Kevin Moriarty

(Missoula Current) With the announcement that Cindy Weese will be stepping down from her long-held position as the executive director of the YWCA, Jen Euell prepares to take over, and she has some ideas for the organization heading into the future.

Euell will begin her new role in January and feels that her life’s work up to this point has led her to and prepared her for this position. Euell has experience with the YWCA working as a night manager in the late 90’s and serving on the board of directors in the early 2000’s.

After leaving the YWCA, Euell was inspired to co-create the GUTS! Program (Girls Using Their Strengths) which helps young girls discover their talents and build self-confidence. After working with women who were survivors of domestic violence, she realized that many of the women had lost all confidence in themselves.

“They were these incredible, strong, capable women. But oftentimes they didn't see themselves that way,” said Euell.

Most recently, Euell is preparing to leave her position as the director of the Student Advocacy Resource Center at the University of Montana, which provides services comparable to the YWCA, but for UM’s student community.

Euell said she feels prepared for her new role at the YWCA but doesn’t expect it to be easy.

“I just recognize that there will be a new challenge every day, but I’m excited about it because I love the work,” said Euell.

The mission of the YWCA is to eliminate racism, empower women and promote peace, justice, freedom and dignity for all. The YWCA Missoula has grown tremendously over the past couple decades and has been able to provide housing, counseling and supportive services for those in need in the Missoula community.

Euell recognizes the great strides that the YWCA has made over the last couple decades and has some ideas of her own on how the organization can continue to grow.

To start, she wants to make the YWCA a great place to work by supporting employees. The YWCA can be a tough place to work and Euell feels that creating a supportive work environment will only strengthen the organization moving forward.

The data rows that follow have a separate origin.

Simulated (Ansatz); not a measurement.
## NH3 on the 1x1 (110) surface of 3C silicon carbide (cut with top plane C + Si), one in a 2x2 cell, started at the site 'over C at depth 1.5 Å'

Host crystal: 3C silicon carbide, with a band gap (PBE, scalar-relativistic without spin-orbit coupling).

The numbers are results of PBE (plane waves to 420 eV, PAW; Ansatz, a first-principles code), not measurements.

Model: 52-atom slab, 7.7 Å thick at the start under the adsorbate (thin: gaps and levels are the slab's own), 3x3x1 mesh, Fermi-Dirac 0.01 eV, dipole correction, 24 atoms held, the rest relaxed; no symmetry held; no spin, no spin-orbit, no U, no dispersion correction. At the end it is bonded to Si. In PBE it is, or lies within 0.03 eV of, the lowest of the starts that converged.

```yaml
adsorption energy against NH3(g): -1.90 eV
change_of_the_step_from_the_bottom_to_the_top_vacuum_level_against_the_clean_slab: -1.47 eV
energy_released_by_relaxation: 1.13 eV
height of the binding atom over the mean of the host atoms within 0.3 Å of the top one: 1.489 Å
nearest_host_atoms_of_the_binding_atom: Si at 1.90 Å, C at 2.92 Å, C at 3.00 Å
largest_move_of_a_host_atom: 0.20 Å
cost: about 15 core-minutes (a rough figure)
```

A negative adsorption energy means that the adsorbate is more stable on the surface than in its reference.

Euell also hopes to transition the organization from focusing primarily on supportive services for survivors of domestic violence to looking at prevention and root causes.

Euell does not know what these efforts will look like in practice yet, but she is striving to continue pushing the mission of the YWCA forward in the Missoula community.

“I’m excited for what we come up with next,” said Euell, “I don't have the answers. I think the people who work there and the people we serve have the answers to these questions.”